Saturday, March 14, 2015

Pakistan court orders Zaki-ur-Rehman Lakhvi's release, outraged India summons envoy | Zee News

Pakistan court orders Zaki-ur-Rehman Lakhvi's release, outraged India summons envoy | Zee News


The Modi Government passing its first major economic reform measure, with the Rajya Sabha approving the Insurance Laws Bill to raise FDI cap in the Insurance sector from 26% to 49 %, is prominently covered by today's papers. "Together, the BJP and Congress push insurance door open, - NCP, BJD, ADMK also stand up to support", is the top headline in The Indian Express. "Finally, Acche Din to arrive for Insurance" - headlines The Economic Times.

Most papers carry photographs - of senior Congress leaders, led by Sonia Gandhi, in a display of support to former Prime Minister Manmohan Singh. "Sonia leads solidarity march to Manmohan's residence" writes the Statesman, after he was summoned as an accused by a special CBI court, over the alleged Talabira-Hindalco  Coal Scam.
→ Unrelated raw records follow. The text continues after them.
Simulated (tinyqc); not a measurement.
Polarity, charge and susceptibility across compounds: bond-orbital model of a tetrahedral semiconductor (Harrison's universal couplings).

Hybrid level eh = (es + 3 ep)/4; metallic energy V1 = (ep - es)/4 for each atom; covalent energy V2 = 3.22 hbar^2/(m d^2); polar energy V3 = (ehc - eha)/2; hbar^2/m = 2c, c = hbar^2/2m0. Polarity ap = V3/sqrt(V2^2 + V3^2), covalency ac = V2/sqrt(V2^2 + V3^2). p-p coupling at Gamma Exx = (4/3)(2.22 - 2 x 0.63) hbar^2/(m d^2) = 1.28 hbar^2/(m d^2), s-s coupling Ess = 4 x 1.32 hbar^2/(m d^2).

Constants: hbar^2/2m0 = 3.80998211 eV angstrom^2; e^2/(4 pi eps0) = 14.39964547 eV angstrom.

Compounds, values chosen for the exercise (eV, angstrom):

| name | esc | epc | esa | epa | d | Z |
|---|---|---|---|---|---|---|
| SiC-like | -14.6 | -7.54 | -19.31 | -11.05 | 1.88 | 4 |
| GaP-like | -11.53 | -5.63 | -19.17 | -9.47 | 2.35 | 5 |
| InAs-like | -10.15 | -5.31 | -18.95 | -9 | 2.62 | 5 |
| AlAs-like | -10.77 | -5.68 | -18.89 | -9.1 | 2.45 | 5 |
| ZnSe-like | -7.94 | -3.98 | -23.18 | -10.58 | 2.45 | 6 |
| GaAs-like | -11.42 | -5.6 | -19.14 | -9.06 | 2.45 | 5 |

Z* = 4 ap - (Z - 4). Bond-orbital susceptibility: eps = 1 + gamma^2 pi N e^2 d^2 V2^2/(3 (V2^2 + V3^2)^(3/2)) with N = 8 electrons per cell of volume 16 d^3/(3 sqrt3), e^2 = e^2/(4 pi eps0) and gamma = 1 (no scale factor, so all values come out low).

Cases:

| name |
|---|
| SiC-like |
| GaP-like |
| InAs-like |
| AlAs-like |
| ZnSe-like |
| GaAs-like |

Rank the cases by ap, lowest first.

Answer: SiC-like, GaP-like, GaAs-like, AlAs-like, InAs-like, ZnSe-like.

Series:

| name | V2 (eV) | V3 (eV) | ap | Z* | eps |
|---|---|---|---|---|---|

Hindustan reports that the Union Home Ministry has told the J&K government to book the recently released separatist leader - Masarat Alam - at the first possible provocation, amidst an increasing attack from the Opposition, after it emerged that the anti-India campaigner's release could have been thwarted. Alam and his associates are to be kept under tight surveillance.

Mail Today reports that the Intelligence Bureau has alerted the government about fraudulent lottery schemes, run across India, by an organised syndicate in Pakistan possibly linked to Dawood Ibrahim, that sucks out huge amounts of money from gullible Indians, to the tune of over 4 lakhs crore rupees.

In an exclusive The Times of India writes - The government is looking at sweeping changes to the Law  governing the Employees Provident Fund, and has suggested doing away with the mandatory 12% contribution by employees in certain cases, while retaining the employer's share.

And finally, The Asian Age reports of the launch by Google, of a virtual tour of Nepal's Everest region, allowing armchair tourists a rare glimpse of life.